From what has been said in the preceding pages, there are three general forms of church music: the plain chant, the music termed alla Palestrina, and modern figured music.

(a.) Plain chant is the old and original song of the church, of which the forms, like those of a dead language, are fixed and immutable. Long, long ago the secret of plain chant composition was lost, and it is probable that we have lost in great measure also the secret of its proper execution.

“The leading idea which is represented by plain chant,” says Canon Oakeley,[156] “and in no degree by any other style of music, except that which consists in bare recitative, is that in certain cases music best discharges her office by retreating, as it were, in despair before certain divine words, and contenting herself with merely providing a vehicle for their utterance, so simple as not by any studied beauty of its own to detract from their intrinsic majesty and power. This, I think, will be admitted to be the leading idea of plain chant, though I am far from denying that accidentally this idea produces some of the most attractive charms of the divine art in its results.... In many of these accidental instances plain chant not only excels other music, but absolutely sets it at defiance in its own particular line.” Hence a celebrated musician is reported to have said that he preferred the plain chant of the Preface and the Pater Noster to all he himself had ever written.

In the beginning this chant was not even harmonized. It was plain and unadorned, as its name implies—cantus planus.

(b.) The music of Palestrina is the last and triumphant result of the efforts that were made in his time and before it to vary, to modify, and to adorn the plain chant, which all had found too simple and too monotonous.

Pope John XXII., elected in 1316, [pg 658] complains of the novelties introduced into the execution of plain chant in his day. These innovations he condemns as unbecoming and undevotional, especially the attempts to vary the measure; but he immediately adds: “We do not intend by this to prohibit that occasionally, especially on festival days, either at the solemn Masses or the other divine offices, some harmonious combinations (consonantiæ quæ melodiam sapiunt), viz., harmonies of the octave, the fifth, the fourth, and such like, on the simple ecclesiastical chant, be sung; in such manner, however, that the integrity of the chant remain untouched, and nothing of this grave and stately music (musica bene morata) be changed, especially since these harmonies delight the ear, excite devotion, and prevent the spirit of those who sing to God from drooping” (torpere non sinunt). (Extr. Comm., lib. iii., cap. 1, Docta Sanctorum.) This Constitution is the earliest utterance of the popes concerning church music—at least since innovations were attempted—that we possess. The abuses of which Pope John XXII. complained continued to exist, and even to increase, till the time of the Council of Trent, when Palestrina produced that style of music which is known by his name, and which, though built upon the plain chant, is as unlike it as Grecian is unlike Italian architecture. It is equally unlike modern music. It differs from plain chant, being an unbroken series of artistically-constructed harmonies, in which unison is unknown. It differs from modern music by the absolute disuse of instruments of any kind (even the organ), by the exclusion of all passages for soli, and by being written in plain chant tonality. “With the grave Gregorian melody, learnedly elaborated in rigorous counterpoint, and reduced to greater clearness and elegance without any instrumental aid,” says Picchianti, “Palestrina knew how to awaken among his hearers mysterious, grand, deep, vague sensations that seemed caused by the objects of an unknown world, or by superior powers in the human imagination.”[157]

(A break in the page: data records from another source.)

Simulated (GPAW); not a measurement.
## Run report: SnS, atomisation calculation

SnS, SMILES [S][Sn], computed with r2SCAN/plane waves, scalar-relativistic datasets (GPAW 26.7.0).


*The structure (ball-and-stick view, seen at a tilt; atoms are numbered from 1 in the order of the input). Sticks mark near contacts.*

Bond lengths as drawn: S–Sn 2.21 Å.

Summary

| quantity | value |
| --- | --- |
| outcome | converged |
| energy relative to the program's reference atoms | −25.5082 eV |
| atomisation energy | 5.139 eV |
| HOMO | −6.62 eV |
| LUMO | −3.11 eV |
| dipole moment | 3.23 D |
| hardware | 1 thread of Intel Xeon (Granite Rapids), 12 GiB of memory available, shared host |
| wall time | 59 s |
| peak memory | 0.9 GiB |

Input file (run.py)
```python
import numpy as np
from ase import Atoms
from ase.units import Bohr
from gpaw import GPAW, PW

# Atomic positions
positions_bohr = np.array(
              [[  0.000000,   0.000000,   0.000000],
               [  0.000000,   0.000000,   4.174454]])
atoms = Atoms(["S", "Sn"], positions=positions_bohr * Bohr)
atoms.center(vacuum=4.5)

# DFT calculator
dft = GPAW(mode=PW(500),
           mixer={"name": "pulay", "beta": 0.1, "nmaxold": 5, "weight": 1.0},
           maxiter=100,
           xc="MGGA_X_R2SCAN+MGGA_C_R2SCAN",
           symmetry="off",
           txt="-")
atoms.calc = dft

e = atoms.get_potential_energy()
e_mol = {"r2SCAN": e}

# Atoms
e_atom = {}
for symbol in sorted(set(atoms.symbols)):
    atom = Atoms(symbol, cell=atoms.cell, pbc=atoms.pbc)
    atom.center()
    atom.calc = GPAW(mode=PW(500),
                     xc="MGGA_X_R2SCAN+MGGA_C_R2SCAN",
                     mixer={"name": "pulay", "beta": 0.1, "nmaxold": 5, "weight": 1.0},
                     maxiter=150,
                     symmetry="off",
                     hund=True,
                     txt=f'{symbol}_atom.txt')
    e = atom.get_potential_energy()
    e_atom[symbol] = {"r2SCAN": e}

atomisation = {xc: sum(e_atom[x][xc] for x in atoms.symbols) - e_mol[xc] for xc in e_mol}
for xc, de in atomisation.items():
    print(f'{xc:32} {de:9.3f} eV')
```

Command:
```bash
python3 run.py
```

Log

(c.) Modern music differs essentially from all that went before it, and this difference is attributable to two principal causes: 1. The improvement in the manufacture and the use of instruments, and their introduction into the church; and, 2, The influence of theatrical music on that of the church, before alluded to. Modern music could not be in ancient times, for the want of modern instruments. As the perfection of the art of vaulting gave us that advance on the simple lines and heavy masses of Grecian architecture which we have in Gothic and Italian architecture, so the modern developments in orchestration have changed the whole character of music in the church and out of it.

The influence of operatic music on that of the church is seen in the attempt of modern composers of church music to make it dramatic. Church music, as Palestrina and the other great masters of the old Roman school had conceived it, had been treated as an emanation of pure sentiment, stripped of all human passion—as something ideal. The modern composers, on the contrary, pretend by their music to express dramatically the sense of the text. They say that, to be dramatic, it is not necessary to be theatrical, and they point to certain compositions [pg 659] of Cherubini, Beethoven, Hummel, and even Haydn, in which they say the contrary is practically demonstrated.[158]

It must, however, be confessed that modern composers, by trying to be dramatic, have more frequently fallen into the great fault of being theatrical than they have avoided it.

The use of instrumentation and of dramatic expression has given them immense scope, but their success bears no proportion to their talents, their opportunities, their numbers, and the immense quantity of their compositions.